There have been times when I’ve wished that I’d gotten losing my virginity “out of the way”. I used to have the idea that my wedding night would be reminiscent of a Hollywood film.  It would be perfect, it would all come naturally to me, there would be no awkward moments, no embarrassing mistakes and  I was certain that it would be the most amazing and pleasurable night of my life. Now I know better! Of course it’s going to be messy, I will be totally inexperienced and I won’t know which buttons to press! But as the saying goes “practise makes perfect” and who better to practise with than the one whom you waited for, the receiver of your most precious gift? How much better will that be rather than being picture perfect and yet filled with regret and pain from previous sexual partners to whom you have given anyway something that you cannot take back? Your virginity does not have a returns policy.  There have also been times when I’ve felt like a freak, when everyone else seems to be ‘doing it’ apart from me. I’ve felt the pressure to conform and be like everyone else.

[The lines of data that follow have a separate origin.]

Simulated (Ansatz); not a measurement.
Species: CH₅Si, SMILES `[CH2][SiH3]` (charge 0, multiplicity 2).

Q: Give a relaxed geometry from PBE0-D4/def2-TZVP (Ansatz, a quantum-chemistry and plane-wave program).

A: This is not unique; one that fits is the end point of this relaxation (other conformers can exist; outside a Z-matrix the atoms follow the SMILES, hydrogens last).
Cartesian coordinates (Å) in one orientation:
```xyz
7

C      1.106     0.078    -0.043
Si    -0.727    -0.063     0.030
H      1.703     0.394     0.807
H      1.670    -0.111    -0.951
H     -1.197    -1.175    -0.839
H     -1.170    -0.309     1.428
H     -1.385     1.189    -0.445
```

True love waits. A well-known saying. Maybe even an over-used saying. But such a true saying and one that I believe so strongly in. I recently split up with my boyfriend. We were very much in love and had been together for a significant amount of time. I’d spent time with his family and he’d spent time with mine. We’d planned to get married and had discussed the plans for our future. I thought I knew every single part of his being. He was the most kind, generous, loving man that I had ever met and I had the privilege of being able to call him my boyfriend.